Top Ten stocking fillers (for less than £10)
These last minute presents, bought in haste, can be enjoyed at leisure over the holiday break.
1. Flimby’s Poet Laureate Ethel Fisher has published a second selection of Humorous Tales in Cumberland Dialect Rhyme, available in paperback (£5.99) or on CD (£4.99). This collection includes the classic ‘She’s nivver lived’.
2. This year’s surprise Christmas bestseller is ‘Does Anything Eat Wasps?’, 101 questions and answers from The New Scientist magazine. Wise, weird and wacky answers to such important questions as; ‘Why do geese fly in a V shape’, and ‘How long can I live on beer alone?’

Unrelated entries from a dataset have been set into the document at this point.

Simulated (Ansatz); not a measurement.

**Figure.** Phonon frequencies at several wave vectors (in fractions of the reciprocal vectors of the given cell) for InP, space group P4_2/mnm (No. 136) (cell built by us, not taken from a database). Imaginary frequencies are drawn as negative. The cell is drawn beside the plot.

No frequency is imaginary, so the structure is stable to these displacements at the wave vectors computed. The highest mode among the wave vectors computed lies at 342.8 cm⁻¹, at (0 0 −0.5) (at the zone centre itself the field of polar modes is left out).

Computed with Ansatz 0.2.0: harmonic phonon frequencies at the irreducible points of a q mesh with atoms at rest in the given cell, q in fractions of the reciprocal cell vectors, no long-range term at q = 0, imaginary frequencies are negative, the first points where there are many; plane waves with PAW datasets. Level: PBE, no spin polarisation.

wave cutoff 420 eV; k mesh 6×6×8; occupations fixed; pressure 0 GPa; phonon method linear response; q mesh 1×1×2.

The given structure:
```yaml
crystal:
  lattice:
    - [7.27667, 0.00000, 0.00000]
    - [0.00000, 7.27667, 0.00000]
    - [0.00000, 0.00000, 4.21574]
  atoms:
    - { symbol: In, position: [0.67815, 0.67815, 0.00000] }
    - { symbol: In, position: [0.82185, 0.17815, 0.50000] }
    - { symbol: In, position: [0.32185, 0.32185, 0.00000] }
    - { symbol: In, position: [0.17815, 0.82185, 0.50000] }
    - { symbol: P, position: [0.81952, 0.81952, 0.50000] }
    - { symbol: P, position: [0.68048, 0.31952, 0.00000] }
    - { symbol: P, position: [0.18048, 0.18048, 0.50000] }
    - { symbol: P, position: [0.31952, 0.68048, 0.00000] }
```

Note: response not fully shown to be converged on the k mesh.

3. You can conduct your own investigation into the above with the help of the ‘Cumbria Real Ale Guide’ (£3.95), compiled by the four Cumbria branches of the Campaign for Real Ale. Start with a pint of Yates’ in The Ship at Allonby and count the years it takes to get to The Gate in Yanwath.
4. How long can you live on Rum? If your family name is Jefferson the answer is nearly 300 years. ‘The Jefferson’s of Whitehaven’ by Brian Parnaby (£8.95) is an unofficial history of the trading dynasty from 1704 to 1998. The author has distilled this account from public records, both local and in the Caribbean, and fortified it with maps, copies of original documents, and photographs.
5. Black and white photographs dominate Jeff Taylor’s ‘Keswick: Then and Now’ (£7.50), all profits from which go towards the Wivell Bridge Appeal. This pictorial record of change spanning 100 years has two images on each page, past and present, both taken from the same vantage point. The most apposite are the two photographs showing a flooded Fitz Park and Bowling Club; the first from the 1930’s and the most recent from January 2005, a consequence of the same storm that swept away Wivell Bridge. Pictures of Keswick take precedence although the last chapter also includes some of the outlying villages; Borrowdale, Threlkeld, Braithwaite etc.
6. Borrowdale is the setting for a brutal garroting in ‘Murder in Cumbria’, (£8.95) a round-up of the usual suspects from the last century. Ian Ashbridge recounts 20 infamous cases from the beautiful county’s less attractive past; including the shooting of Percy Toplis, the alleged ‘Monocled Mutineer’.
7. If this subject matter is too unseasonal perhaps Laurie Kemp’s ‘The Ghosts of Cumbria’ (£6.99) will raise your spirits. The characters who haunt these pages include; The Hangman of Brigham, James Lowther, and the headless ghost of Hutton Hall. The lack of hard evidence and the anecdotal nature of these tall tales mean as many questions are posed as answered.
8. No such problem with the Cumbria Crossword Book (£4.99), which contains the answers in the back. Michael Curl has compiled Cumbria Magazine’s monthly crossword for years and here presents his favourite sixty puzzles to test your local knowledge.
9. Local images take pride of place in the Fir Press ‘West Cumbria Calendar 2006’ (£2.99). Although predominantly of Workington there are some photographs, past and present, from Flimby and Maryport.
10. And finally … a Christmas bestseller with a Christmas theme. ‘A Wayne in a Manger’ (£10) by Gervase Phinn is a collection of Christmas and Nativity Play stories form his bestselling Dales books. In the land of tea-towel headgear and cardboard angel wings, we meet the inn-keeper who fancied Mary, the baby Jesus whose head fell off, and the wise man who said ‘woof’.